Oracle SQL: LISTAGG vs. XMLAGG - different results when using CASE WHEN-CodePudding

I try to use listagg over xmlagg to bypass the length limitation of 4000 bytes of listagg.

My statement however includes a case whenstatement, causing different results:

Select date_column as "Some Date",
       sum(case when status = 'active' then 1 else 0 end) as "active id numbers",
       listagg(case when status = 'active' then id_number END, ',' on overflow truncate) within group (order by id_number) as "Listagg List of active id numbers"
       rtrim(xmlagg(xmlelement(e,case when status = 'active' then id_number END,',').extract('//text()') order by id_number).GetClobVal(),',') AS "Xmlagg List of active id numbers"
from   mytable
group by date_column;

Result:

Date	Active id numbers	Listagg List of active id numbers	Xmlagg List of active id numbers
01/01/2021	4	2334,12333,512333,611651	2334,,,,,12333,,,,512333,,611651,,
01/02/2021	6	4213,6481,7900,16515,22060	,,,4213,,,6481,,,,,,7900,,16515,22060,,,,,,
01/03/2021	2	416,754	,,,416,,,,,,,,754,,,

I face two issues with xmlagg over listagg:

apparently, the function of xmlagg would always trigger even if case when is not true, causing empty , eliminators
performance: it is much slower (~3 times the execution time)

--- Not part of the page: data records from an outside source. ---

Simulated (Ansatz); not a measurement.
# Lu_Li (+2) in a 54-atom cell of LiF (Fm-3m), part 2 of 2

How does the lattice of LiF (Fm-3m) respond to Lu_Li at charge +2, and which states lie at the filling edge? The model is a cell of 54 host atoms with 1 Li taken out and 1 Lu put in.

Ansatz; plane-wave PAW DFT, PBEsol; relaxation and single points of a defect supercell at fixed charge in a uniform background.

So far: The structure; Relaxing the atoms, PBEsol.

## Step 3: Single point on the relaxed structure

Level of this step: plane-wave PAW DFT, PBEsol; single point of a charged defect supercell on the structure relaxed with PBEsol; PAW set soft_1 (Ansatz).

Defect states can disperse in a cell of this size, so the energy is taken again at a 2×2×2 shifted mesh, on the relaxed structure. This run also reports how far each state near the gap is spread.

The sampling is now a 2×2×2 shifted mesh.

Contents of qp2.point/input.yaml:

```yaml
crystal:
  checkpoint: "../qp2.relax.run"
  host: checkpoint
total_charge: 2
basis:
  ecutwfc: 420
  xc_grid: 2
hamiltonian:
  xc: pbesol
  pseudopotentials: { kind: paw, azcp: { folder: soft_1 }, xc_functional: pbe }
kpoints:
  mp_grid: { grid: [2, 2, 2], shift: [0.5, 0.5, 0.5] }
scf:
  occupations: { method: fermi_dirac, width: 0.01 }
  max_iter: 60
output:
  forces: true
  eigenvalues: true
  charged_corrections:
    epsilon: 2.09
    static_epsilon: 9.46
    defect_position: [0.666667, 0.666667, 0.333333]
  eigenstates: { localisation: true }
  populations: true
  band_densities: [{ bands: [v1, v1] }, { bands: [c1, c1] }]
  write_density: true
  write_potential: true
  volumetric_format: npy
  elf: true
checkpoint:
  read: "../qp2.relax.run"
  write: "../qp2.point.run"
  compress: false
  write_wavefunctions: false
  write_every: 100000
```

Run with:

Did I do some mistake with using case when within xmlagg?

Thanks in advance!

CodePudding user response：

As I said in my previous answer, you could alternatively filter in the WHERE clause rather than using a CASE expression:

Select date_column as "Some Date",
       COUNT(*) as "active id numbers",
       RTRIM(
         XMLAGG(
           XMLELEMENT(
             E,
             id_number,
             ','
           ).EXTRACT('//text()')
           ORDER BY id_number
         ).GetClobVal(),
         ','
       ) AS LIST
from   mytable
where  status = 'active'
group by date_column;

That way you will not include the non-active values that will be converted to null by the CASE expression.

db<>fiddle here

Or, you can use a custom aggregation function.

As for the difference, LISTAGG is documented to ignore NULL values:

The arguments to the function are subject to the following rules:

The measure_expr can be any expression. Null values in the measure column are ignored.

XMLAGG does the same:

XMLAgg is an aggregate function. It takes a collection of XML fragments and returns an aggregated XML document. Any arguments that return null are dropped from the result.

However, if you do:

SELECT DUMP(XMLELEMENT(E, NULL, ',').EXTRACT('//text()')) FROM DUAL;

You will find that the output has Typ=58 which is an XMLTYPE data type (and not a string) so the values being aggregated are not NULL and are not going to be ignored.

For example:

CREATE TABLE table_name (value) AS
SELECT 1 FROM DUAL UNION ALL
SELECT 2 FROM DUAL UNION ALL
SELECT NULL FROM DUAL UNION ALL
SELECT 4 FROM DUAL;

Select LISTAGG(value, ',') WITHIN GROUP (ORDER BY ROWNUM) AS listagg_list,
       RTRIM(
         XMLAGG(
           XMLELEMENT(
             E,
             value,
             ','
           ).EXTRACT('//text()')
           ORDER BY ROWNUM
         ).GetClobVal(),
         ','
       ) AS xmlagg_list
from   table_name;

Outputs:

LISTAGG_LIST XMLAGG_LIST

1,2,4 1,2,,4

LISTAGG_LIST	XMLAGG_LIST
1,2,4	1,2,,4

db<>fiddle here

And regarding performance, you are asking the XMLAGG solution to create XML elements and then extract the text from the XML element and then aggregate and convert the XMLType to a CLOB (rather than a smaller VARCHAR2) and then to strip trailing commas; it is unsurprising that, when it doing so much more work, that it takes longer.